Puig Rodon (Corçà - Baix Empordà)

If you don't want to lose the sheep, hang a bell round its neck.

Today we delve into the world of livestock and shepherds using a bell as a way in. This is a bell from Roman times, although it is identical to those used today. It comes from the villa of Puig Rodon in Corçà, Baix Empordà, and dates from the 2nd or 3rd  century AD. The villa has been known since the mid-19th century and Josep Pella i Forgas reported its discovery in 1854. Mosaics were found there and some fragments were brought to the museum in 1873. However, it was not until the excavation campaigns of the 1980s that detailed knowledge was obtained.

The iron bell is about 13 cm high, including the suspension ring, although it has lost its clapper. Given its size, it was probably used for sheep. In fact, footprints of sheep or lambs, piglets and poultry have been found imprinted on tiles manufactured in the same villa, stepped on while they were drying, before firing.
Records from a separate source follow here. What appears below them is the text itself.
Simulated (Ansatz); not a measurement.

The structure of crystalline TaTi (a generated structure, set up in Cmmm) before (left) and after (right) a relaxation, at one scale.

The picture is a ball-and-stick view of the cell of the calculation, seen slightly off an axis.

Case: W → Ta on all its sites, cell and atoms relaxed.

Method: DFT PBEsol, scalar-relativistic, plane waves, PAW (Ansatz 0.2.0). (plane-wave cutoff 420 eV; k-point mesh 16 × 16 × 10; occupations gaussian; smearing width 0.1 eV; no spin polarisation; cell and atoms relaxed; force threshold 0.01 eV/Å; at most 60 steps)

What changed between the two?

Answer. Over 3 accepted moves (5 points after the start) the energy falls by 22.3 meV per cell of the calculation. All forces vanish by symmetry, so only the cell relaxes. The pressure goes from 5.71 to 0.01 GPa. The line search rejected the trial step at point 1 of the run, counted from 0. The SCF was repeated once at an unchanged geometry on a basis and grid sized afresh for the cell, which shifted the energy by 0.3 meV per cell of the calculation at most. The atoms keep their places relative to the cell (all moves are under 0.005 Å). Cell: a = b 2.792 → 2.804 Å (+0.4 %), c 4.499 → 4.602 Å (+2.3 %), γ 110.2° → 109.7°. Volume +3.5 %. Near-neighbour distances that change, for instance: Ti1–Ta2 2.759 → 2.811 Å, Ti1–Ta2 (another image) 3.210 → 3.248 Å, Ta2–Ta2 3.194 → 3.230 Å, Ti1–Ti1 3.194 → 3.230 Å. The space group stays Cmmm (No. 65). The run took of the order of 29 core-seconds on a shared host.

Bells of this size or smaller, and larger ones used for oxen or cows (such as the 21-cm example from the villa of Pla de l’Horta in Sarrià de Ter) are well known in the Roman world. Livestock played an important role in the economy –for food, making bone and horn instruments and objects, hides, leather, etc.– and was an important element in the pars rustica of villas.

Two of the twelve books of the treatise De re rustica by Columella (1st century AD) are devoted to livestock. Latin non-agronomic literature also echoes this world. A world of shepherds, idyllic and idealised in the extreme, is present in one of the works of the classical poet par excellence, Virgil, in his Bucolics.